This is exactly the solution I'm imagining. You do a take home after the initial soft screen(s) but prior to coming on-site. Onsite the focus is on the work you did for the take home--discussion like "why did you model X that way?", "if a new requirement Y was added, how would it impact the design", etc. And of course all the normal soft talk and cultural stuff. Just don't put them in front of a board and ask them to solve something under pressure, please.

aprdm|5 years ago

I had that exactly experience with a start up and it was awesome! They also were very generous in the the time given to solve it (2w).

pmiller2|5 years ago

Ten people? 10?! I guess if it's really 5 slots with 2 interviewers (though that has its own set of disadvantages, on both sides), I guess. But, that just sounds like a distressingly long day.

triztian|5 years ago

It was, 5 meetings including lunch. Each meeting had at least 2 interviewers and I had lunch with my prospective manager and another senior peer.

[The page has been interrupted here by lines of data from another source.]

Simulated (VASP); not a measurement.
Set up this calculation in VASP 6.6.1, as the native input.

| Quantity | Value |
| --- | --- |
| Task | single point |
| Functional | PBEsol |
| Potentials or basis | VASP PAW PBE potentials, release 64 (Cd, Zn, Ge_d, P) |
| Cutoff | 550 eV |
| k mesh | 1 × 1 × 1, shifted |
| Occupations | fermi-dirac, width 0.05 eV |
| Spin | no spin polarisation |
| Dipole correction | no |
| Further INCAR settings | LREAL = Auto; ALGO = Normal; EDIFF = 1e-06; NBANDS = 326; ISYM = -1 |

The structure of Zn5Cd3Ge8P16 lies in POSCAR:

  1. 2 pms - collab and project management questions.
  2. Trivia Q&A with 2 devs and tech projects
  3. Lunch with Dir. Eng, and senior dev.
  4. Whiteboard leetcode with A researcher and a junior dev.
  5. Systems design with Dir. Eng and a senior devops
  6. Chat sessionr for questions with VP of Eng.
Needles to say I was burn out on the systems interview after having been in interviewing mode all day and the interviewers were definitely mentally drained, nitpicking on a lot of low leve elements on a systems design task.